The $10 bill is no place for a woman.

At least, not yet.

Unfor­tu­nately, a female gracing the ten seems inevitable in light of our political class’s obsession with identity pol­itics and vic­tim­ization.

When Treasury Sec­retary Jack Lew announced this summer that he was replacing Alexander Hamilton on the $10 bill with a yet-unnamed woman, he called it a triumph for our “inclusive democracy.”

Because nothing screams democracy like an unelected bureaucrat making uni­lateral deci­sions.

Being on the face of a bill is a high honor, reserved for only the greatest political figures in our nation’s history. American cur­rency isn’t just a sign of our eco­nomic prowess, it’s also one of our largest public memo­rials. Our elected rep­re­sen­ta­tives ought to delib­erate on who best rep­re­sents the country before bestowing this honor.

Since the stan­dard­ization of our cur­rency in 1928, however, this task has fallen to bureau­crats. This is the embod­iment of pro­gressive admin­is­trative rule.

But the lack of def­erence to repub­lican gov­ernment is not the worst sin Lew com­mitted in replacing Alexander Hamilton on the ten. That honor is reserved for his com­mitment to placing a woman in his stead.

Being placed on a dollar bill ought to be a result of merit. But for now, that’s a problem if you want a woman there. Make no mistake, there are many suc­cessful women in our history. But we don’t just put suc­cessful people on our money, we put only the greatest of the great — those figures who created or saved the Union, or guided it through times of intense troubles. And when it comes to women, America simply doesn’t have an equiv­alent to a Queen Eliz­abeth or even a Mar­garet Thatcher.

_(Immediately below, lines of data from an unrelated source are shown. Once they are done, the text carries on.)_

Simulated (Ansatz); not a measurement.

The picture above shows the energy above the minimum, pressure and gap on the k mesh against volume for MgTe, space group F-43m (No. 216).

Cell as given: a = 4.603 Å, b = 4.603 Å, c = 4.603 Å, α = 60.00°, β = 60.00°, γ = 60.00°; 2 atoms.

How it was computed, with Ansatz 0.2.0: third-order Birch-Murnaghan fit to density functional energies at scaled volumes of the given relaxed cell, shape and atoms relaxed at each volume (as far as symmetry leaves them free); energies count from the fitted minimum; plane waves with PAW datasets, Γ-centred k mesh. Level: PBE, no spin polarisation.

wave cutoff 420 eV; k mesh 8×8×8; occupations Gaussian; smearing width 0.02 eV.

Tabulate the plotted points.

Take Harriet Tubman, a likely choice for the honor of being on the ten based on online polling. She saved many blacks from slavery and served as a useful Union spy. She even lead a mil­itary expe­dition at Com­bahee Ferry during the Civil War, the first female to lead troops in the war. Those are notable accom­plish­ments, but they are simply no match for those of Alexander Hamilton.

Hamilton was a war hero and a political genius. During the Rev­o­lution he raised and trained his own artillery company and demon­strated his courage and tac­tical acumen at the battle of Harlem Heights. Wash­ington pro­moted him to Lieu­tenant Colonel and retained him as a senior aide.

Hamilton co-authored the Con­sti­tution and served as one of its premier defenders in the Fed­er­alist Papers. He opposed slavery and oversaw the cre­ation of a political union strong and prin­cipled enough to one day defeat it.
During his tenure as Treasury Sec­retary he did nothing less than save the republic by fixing its credit problem and putting its shoddy finances in order. He spent 30 years in public service in the con­ti­nental con­vention, pres­i­dential cabinet, and Con­gress.

It’s not just Harriet Tubman: no American woman and few men from Hamilton’s gen­er­ation or any other comes close to reaching that level of political greatness.

Therefore, the only reason to award a woman a place on the ten has nothing to do with achievement and every­thing to do with pol­itics.

This obsession with identity creates faction and destroys the public sense of a common good. Liberal prin­ciple pits dif­fering groups against one another with nar­ra­tives of vic­tim­ization and oppression.

Women, we are told, need to be on our cur­rency because “their” accom­plish­ments haven’t been rec­og­nized enough. This is absurd. Indi­vidual women are not rep­re­sen­tative of all women every­where.

Identity should not be more important than accom­plishment. That’s the problem with placing a woman on the ten. The decision to do so empha­sizes what someone is over what they’ve done. It under­mines the classic American ded­i­cation to merit and ability in favor of trib­alism.

We can do better than that. We can hold off on putting a woman on the ten until one of them earns the honor.